Submitter: CCS ([email protected])
Submitted: 2013-02
Status: Discussion
Backwards compatible:**Yes (Only Annotation)**
To ALTO Version: ?
For the page / word and character confidence the values for the calculation are not defined in the schema.
To establish a common calculation method the idea was to share the calculation method and to define a common rule for this to make the confidence values comparable.
Here the calculation methods as calculated until now by CCS with docWorks.
Precondition detail:
ABBYY FineReader up to version 7.1: the character confidence range was defined for 28 (good) to 55 (bad)

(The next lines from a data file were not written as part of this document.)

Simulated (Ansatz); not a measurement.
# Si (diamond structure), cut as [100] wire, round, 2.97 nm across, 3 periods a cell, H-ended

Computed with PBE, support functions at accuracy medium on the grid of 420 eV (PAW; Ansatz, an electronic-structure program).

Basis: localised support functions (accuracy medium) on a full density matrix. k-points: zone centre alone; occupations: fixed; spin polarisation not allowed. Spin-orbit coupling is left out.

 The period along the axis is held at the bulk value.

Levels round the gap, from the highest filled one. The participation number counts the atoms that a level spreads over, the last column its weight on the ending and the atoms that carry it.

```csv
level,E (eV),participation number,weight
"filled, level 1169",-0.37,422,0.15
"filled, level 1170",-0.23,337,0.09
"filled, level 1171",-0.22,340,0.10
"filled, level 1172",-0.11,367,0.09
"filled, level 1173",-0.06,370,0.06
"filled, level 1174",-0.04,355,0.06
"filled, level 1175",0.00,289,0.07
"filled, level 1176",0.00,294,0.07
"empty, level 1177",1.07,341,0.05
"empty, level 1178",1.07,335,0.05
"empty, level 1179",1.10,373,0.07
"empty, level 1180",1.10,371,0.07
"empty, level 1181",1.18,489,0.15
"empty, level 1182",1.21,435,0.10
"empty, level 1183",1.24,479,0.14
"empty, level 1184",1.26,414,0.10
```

ABBYY FineReader starting version 8.0: the character confidence range was defined for 0 (good) to 100 (bad)
These ranges have to be transformed into the range defined by ALTO (range 0 to 9; see below). There unsharpness appeares.
CCS continued calculations for WC due to that on more precised values from ABBYY (range 28 - 55 / 0 - 100), Due to that rounding differences can appear on following values of WC from CC within the ALTO!
CC:
The character confidence is defined in ALTO in a scale of "0" to "9" - "0" is best, 9 is worst.
Character Confidence is determined according to ABBYY character confidence.
The results from the Finreader engines are normalized to the ALTO scale of 0 to 9 per character.
e.g. the word FAX - detected 100% ok by OCR engine will have a CC of 000 - one digit for every character.
WC:
Word Confidence is determined based on character level confidence.
The better the character confidence the better the word confidence.
In addition the word confidence is influenced by the dictionary verification.
If a word is found in the dictionary, it increases the word confidence value.
The longer the word, the higher the confidence value.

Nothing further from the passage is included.